ICAP Training Course on Emissions Trading in São Paulo
From 3 until 12 May 2016, the 15th ICAP Training Course on Emissions Trading brought together climate policy professionals from Latin America to learn about emissions trading as a tool for climate protection and to discuss the options of implementing such systems in Latin America. The São Paulo course was the fifteenth of its kind and continues a series of past ICAP events held around the world since 2009. 25 mid-career professionals from seven Latin American countries attended the course, which was facilitated by Benjamin Görlach and Pedro Barata led the course.
Ecologic Institute designed the curriculum and helped organize the course, which was carried out under the auspices of the International Carbon Action Partnership (ICAP) in close cooperation with the Iniciativa Empresarial em Clima, the Ethos Institute and the Centro de Estudos em Sustentabilidade at the Fundação Getúlio Vargas, which hosted the event. ICAP is a forum of 29 national and regional governments and jurisdictions, including several EU countries, the EU Commission, as well as a number of US states and Canadian provinces part of the Western Climate Initiative (WCI) and the Regional Greenhouse Gas Initiative (RGGI), Australia, New Zealand and Tokyo Metropolitan Government (TMG), aiming to advance international cooperation on carbon markets. The course was funded by the EU Commission.

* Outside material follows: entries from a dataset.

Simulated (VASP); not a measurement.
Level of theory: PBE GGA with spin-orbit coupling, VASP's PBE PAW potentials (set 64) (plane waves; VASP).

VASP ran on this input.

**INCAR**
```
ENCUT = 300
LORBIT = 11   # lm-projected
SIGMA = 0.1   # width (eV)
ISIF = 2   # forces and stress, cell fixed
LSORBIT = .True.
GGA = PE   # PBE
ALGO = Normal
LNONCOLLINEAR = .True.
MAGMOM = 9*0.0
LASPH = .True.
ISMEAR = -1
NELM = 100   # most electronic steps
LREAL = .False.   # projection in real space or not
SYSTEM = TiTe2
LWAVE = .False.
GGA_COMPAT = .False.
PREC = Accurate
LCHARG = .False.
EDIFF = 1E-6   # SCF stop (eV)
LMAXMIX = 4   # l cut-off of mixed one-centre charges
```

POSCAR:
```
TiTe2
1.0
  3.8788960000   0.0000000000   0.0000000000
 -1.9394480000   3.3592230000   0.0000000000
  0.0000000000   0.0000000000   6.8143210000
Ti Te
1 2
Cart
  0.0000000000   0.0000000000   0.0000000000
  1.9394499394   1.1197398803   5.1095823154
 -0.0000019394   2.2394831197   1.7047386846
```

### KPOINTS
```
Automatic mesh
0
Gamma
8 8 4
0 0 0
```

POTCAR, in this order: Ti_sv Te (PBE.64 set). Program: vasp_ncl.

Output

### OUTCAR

During the two-week course, participants gained an in-depth understanding of the design and implementation of carbon trading systems as a tool to mitigate greenhouse gas emissions. They had the opportunity to discuss various aspects of emissions trading with experienced practitioners from several EU Member States, the State of Massachusetts, and other jurisdictions with emissions trading systems around the world. The faculty also included experts from academia, think tanks and the private sector in the US, Latin America and Europe. Brazilian speakers accounted for about half of the faculty, representing the local and federal government, energy sector and industry, academia, as well as civil society.
Course topics addressed during the two weeks included the economics of climate change, choosing and combining policy instruments for climate protection, design and scope of emissions trading, allocation mechanisms, GHG inventories and registries, the link of domestic ETS to the international climate regime, carbon market dynamics, and other advanced aspects of ETS design and implementation. In discussing these issues, the course relied on interactive formats and group work, and made ample use of first-hand experience gained with the existing trading schemes in Europe, North America and the Asia/Pacific region.
The course was attended by decision makers and future leaders from government, NGOs, academia and the private sector. Participants came from Argentina, Brazil, Colombia, Ecuador, Mexico, Panama and Peru. They were selected from more than hundred applicants worldwide.